Other persons who attended Harding and became missionaries before 1945 were: Stanton Garrett who went to Rhodesia in 1930; Alvin Hobby, Zambia and Rhodesia, 1938; and J. C. Shewmaker, Zambia 1939. A new surge of Churches of Christ missions occurred after World War II. The leadership of the churches increasingly took up the challenge of taking the Gospel into all the world. Many members of the churches traveled abroad during the war either in the military or in organizations connected with war operations. Their travels opened their eyes. Various leaders encouraged mission undertakings, chief among whom was Otis Gatewood (1911–1999) who spoke on campus at least twice when I was a student at Harding and also in the fifties when I taught there.

When I arrived at Harding in the fall of 1947 I ran into many persons excited about missions. I’m not sure it was all prompted by Harding teachers. Andy T. Ritchie Jr. encouraged evangelism of all sorts, but especially in areas in the United States where Churches of Christ were few. George Benson (president of Harding 1936–1965) certainly encouraged foreign missions, but that was one among many agendas he pursued. He spent far more of his time raising funds for Harding and getting his National Education Program off the ground. Harding College had no one on the faculty assigned to teach mission courses in the late forties. It seems to me that J. Dow Merritt, who was on furlough, may have taught a course in missions and had a group meeting in his residence to encourage missions. Other families lived in Searcy who had been involved in missions, among them the Lawyer family, who had worked in Africa. Various mission study groups sprang up on campus focusing on specific countries, for example, Japan and Germany. I attended the German group even though I did not plan to be a German missionary. My sister, Nedra Jo Olbricht McGill, however, hoped to spend time in Germany. She graduated from Harding in 1949 and after marrying James R. McGill in 1955, they spent 1960–62 in Nürnberg and München, Germany. Missionaries—for example, Keith Coleman who was in Germany, and Dieter Alten who was studying at Lipscomb but who went back to Germany to preach, and Joe Cannon who went to Japan—spoke at the Harding chapel and elsewhere.

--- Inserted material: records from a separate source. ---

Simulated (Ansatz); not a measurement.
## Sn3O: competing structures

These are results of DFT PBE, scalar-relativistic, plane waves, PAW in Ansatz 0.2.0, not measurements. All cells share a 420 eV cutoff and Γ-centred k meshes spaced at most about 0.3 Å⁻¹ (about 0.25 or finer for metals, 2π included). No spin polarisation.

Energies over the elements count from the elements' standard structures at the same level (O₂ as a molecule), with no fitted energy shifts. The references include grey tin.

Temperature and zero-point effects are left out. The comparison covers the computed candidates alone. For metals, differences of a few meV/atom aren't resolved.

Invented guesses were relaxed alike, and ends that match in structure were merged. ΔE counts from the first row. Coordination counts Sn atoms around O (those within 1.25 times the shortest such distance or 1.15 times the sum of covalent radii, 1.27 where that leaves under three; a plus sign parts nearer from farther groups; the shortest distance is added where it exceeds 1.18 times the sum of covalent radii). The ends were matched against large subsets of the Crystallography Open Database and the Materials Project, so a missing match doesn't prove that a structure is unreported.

In the late 1940s several former Harding students departed from the United States. J. C. Reid went to Zambia in 1947; Robert Helsten 1948 to Germany, later to Switzerland; Jack Nadeau to Germany, Samuel Timmerman in 1948 to Belgium, and Joe Cannon, 1947; Robert Harry Fox, Jr., 1949, and George Gurganus to Japan. Most of these people knew each other while on the Harding campus.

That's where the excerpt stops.